Simple Explanatory Data Analysis on Marcus Rashford’s Performance since 2015 using R.

Sujanshahi
3 min readOct 31, 2023

Sujan Shahi

Source: https://www.premierleague.com/players/13565/player/overview

A brief introduction

I am a very passionate football(soccer) fan and have followed Manchester United since I was a boy. Manchester United play in the Premier League in England. It is one of the biggest football leagues in the world. Marcus Rashford is one of our academy players who burst into the scene in 2015/2016, his senior debut season. Since then, he has been a player on watch for Manchester United.

Why This Analysis?

Well, Mainly two main reasons:

1) I am very passionate about football(soccer)

2) I wanted to learn how to use APIs to download data through R, convert the downloaded data from JSON format to an R data frame, and use that data to perform simple analysis.

To keep this analysis concise, I have only presented parts of the R code. To access the R code, please visit my GitHub page here

Accessing General FPL Data using APIs in R

We will use the general API to access general information on teams and players playing in the premier league using the following API: https://fantasy.premierleague.com/api/bootstrap-static/. For more information on FPL APIs, click here.

# Importing Libraries for handling API
library(httr)
library(jsonlite)
library('dplyr')

base_url = 'https://fantasy.premierleague.com/api/bootstrap-static/'
res = GET(base_url)
print(res)

#Converting the raw Unicode data to JSON Format
json_data = fromJSON(rawToChar(res$content))
class(json_data)

Accessing a Player’s Historic Performance Data

We will use the following API to access player-specific data:

https://fantasy.premierleague.com/api/element-summary/{player_id}

To make this reproducible for other players, I went ahead and created a function that takes in a player_id and gets the performance history of that player. We can extract a player_id using the General API provided above.
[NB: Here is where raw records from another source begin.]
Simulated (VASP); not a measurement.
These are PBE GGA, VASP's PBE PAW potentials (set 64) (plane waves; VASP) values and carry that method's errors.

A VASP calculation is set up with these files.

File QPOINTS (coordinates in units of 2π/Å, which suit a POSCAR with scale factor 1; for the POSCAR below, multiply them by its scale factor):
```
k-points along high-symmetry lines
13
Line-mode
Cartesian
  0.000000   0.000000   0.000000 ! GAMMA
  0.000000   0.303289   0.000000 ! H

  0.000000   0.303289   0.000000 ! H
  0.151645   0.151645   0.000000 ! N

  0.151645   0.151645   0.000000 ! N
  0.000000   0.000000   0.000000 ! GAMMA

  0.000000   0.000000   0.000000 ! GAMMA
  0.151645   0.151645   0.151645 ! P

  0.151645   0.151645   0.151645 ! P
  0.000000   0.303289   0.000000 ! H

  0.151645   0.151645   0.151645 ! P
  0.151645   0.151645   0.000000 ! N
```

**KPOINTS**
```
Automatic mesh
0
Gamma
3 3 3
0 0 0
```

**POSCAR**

# Function to get performance data of a player
# Input: player_id, a number (integer) that denotes a player's id
# Output: history_data, ( dataframe ), a dataframe containing historic information of the player with player_id
get_history_data <- function(player_id){
url = paste( 'https://fantasy.premierleague.com/api/element-summary/',toString(player_id), '/', sep="" )
res = GET(url)
history_json_data = fromJSON(rawToChar(res$content))
history_data <- history_json_data$history_past
history_data
}

get_history_data(rashford_info$id)

Marcus Rashford's Performance Data

Goals Scored per Season

Fig: Number of Goals Scored by Marcus Rashford in Premier League Since 2015

Based on the graph, it looks like Marcus Rashford’s goal-scoring form took a big dip of -76% from Season 2019/20 to 2021/22 and it went back up again in 2022/23.

Number of Assists Per Season

Fig: Number of Assists for Marcus Rashford in Premier League Since 2015

Based on the graph, it looks like Marcus Rashford’s goal-scoring form took a big dip of -81% from Season 2020/21 to 2021/22 and it went back up again in 2022/23.

Goals Scored Vs Number of Assists

Fig: Number of Goals vs Number of Assists for Marcus Rashford in Premier League since 2015

Summary

It looks like Marcus Rashford’s goal-scoring form dipped by -76% going from 2019/2020 to 2021/22 whereas his number of assists decreased by -81% going from 2020/21 to 2021/22.

It was a great experience using R to download data using APIs , and using libraries such as tidyverse,dplyr in R to perform data analysis and visualization. I will continue to build on it to expand my knowledge in the field of Data Science.

--

--